The disclosure of the Meltdown and Spectre computer vulnerabilities on 2 January 2018 was in many ways unprecedented. It shocked – and scared – even the experts.

The vulnerabilities bypass traditional security measures in the computer and affect billions of devices, from mobile phones to massive cloud servers.

We have, unfortunately, grown used to attacks on computer systems that exploit the inevitable flaws resulting from vast conceptual complexity. Our computer systems are the most complex artefacts humans have ever built, and the growth of complexity has far outstripped our ability to manage it.

A new kind of vulnerability

Meltdown and Spectre are qualitatively different from previous computer vulnerabilities. Not only are they effective across a wide class of computer hardware and operating systems from competing vendors. And not only were the vulnerabilities hiding in plain sight for more than a decade. The really shocking realisation is that Meltdown and Spectre do not exploit flaws in the computer hardware or software.

As Intel stated in its press release, these attacks:

…gather sensitive data from computing devices that are operating as designed.

The ingenuity of the attacks lies in combining seemingly unrelated design features that were thought to be well understood – stuff we teach undergraduate computer science students. The vulnerability is not in any of the individual features, but in the complex interaction between them.

It turns out that computer systems are insecure not because of mistakes made in the implementation, but because of ill-conceived design.

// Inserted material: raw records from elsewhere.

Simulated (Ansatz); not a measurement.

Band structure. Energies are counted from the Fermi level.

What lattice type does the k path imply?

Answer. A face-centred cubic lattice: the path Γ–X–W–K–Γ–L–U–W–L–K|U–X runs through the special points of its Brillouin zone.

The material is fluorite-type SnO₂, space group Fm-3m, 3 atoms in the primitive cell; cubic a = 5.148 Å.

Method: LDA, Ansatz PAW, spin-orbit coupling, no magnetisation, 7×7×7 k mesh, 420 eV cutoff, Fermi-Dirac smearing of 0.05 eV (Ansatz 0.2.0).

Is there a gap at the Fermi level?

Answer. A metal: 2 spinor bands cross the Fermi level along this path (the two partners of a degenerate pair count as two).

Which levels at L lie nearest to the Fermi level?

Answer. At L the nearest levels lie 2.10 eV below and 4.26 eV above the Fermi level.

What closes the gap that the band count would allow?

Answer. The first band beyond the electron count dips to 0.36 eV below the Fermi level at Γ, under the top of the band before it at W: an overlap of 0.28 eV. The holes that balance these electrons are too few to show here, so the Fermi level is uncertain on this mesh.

As a community of computer systems experts, we have to ask ourselves how such a debacle is possible, and how a recurrence can be prevented.

We have known for a while that the established “wait for something to happen and then try to fix it” approach – better known as “patch and pray” – does not work even for more common implementation flaws, as witnessed by the proliferation of exploits. It works even less well for such insecure-by-design situations.

Automated evaluation of designs

The fundamental problem is that humans are unable to fully understand the conceptual complexity of modern computer systems and how its seemingly unrelated features might interact. There is no hope that this will change.

But solving complex problems is what machines are increasingly good at. So, the only real solution can be the automated evaluation of designs, with the aim of mathematically proving that under all circumstances a design will behave in a way that is considered secure – in particular by not leaking secret data.

In other words, a design must be considered insecure unless there is a rigorous mathematical proof to the contrary.

This is not an easy ask by any definition, and much more work across many areas of computer science and engineering is needed to make it a reality. But we need to start somewhere, and we need to start now.

We will reap benefits of embarking on such a program long before we achieve the goal of rigorous end-to-end proof. Significant improvements will be achieved through partial results, both in the form of proving weaker properties, and by establishing desired properties in a less rigorous fashion.

For example, an incomplete evaluation may be more feasible than a complete one, and produce a probabilistic result, such as a greatly reduced likelihood of exploits.

Rewriting the hardware-software contract

A necessary, and overdue, first step is a new and improved hardware-software contract.

Computer systems are a combination of hardware and software. The people and companies that develop hardware are largely separate from those developing the software. Given the vastly different skills and experience required, this is inevitable.

To make development practical, both sides work to an interface, called the instruction-set architecture (ISA), which presents the contract between hardware and software functionality.

The problem, clearly exhibited by the Meltdown and Spectre attacks, is that the ISA is under-specified for security, or safety for that matter. It simply does not provide ways to isolate the speed of progress of a computation from other system activities.

The ISA a functional specification, meaning it defines how the visible state of the machine will (eventually) change if an operation is triggered. It intentionally abstracts away anything to do with time. In particular, it hides how long operations take and how this time depends on the internal state of the machine. The problem is that this internal state depends on potentially confidential data processed by previous operations.

This means that by observing the exact timing of particular sequences of operations, it is possible to infer data that is supposed to be kept secret. This is exactly what happened with Meltdown and Spectre.

The abstraction is there for a good reason: It allows hardware designers to change things “under the hood”, usually in order to improve performance. Consequently, there will be resistance from hardware manufacturers to a tighter contract. But we believe that the refined specifications can be kept abstract enough to retain manufacturers’ ability to innovate, and to avoid exposing confidential IP.

The ConversationThe recent debacle has shown that the ISA is too abstract, making it impossible to tell whether a system is secure or if it will leak secrets. This must change, urgently.

Gernot Heiser, Chief Research Scientist at CSIRO's Data61; Scientia Professor and John Lions Chair, UNSW and Yuval Yarom, Researcher, CSIRO’s Data61; Senior Lecturer,, University of Adelaide

This article was originally published on The Conversation. Read the original article.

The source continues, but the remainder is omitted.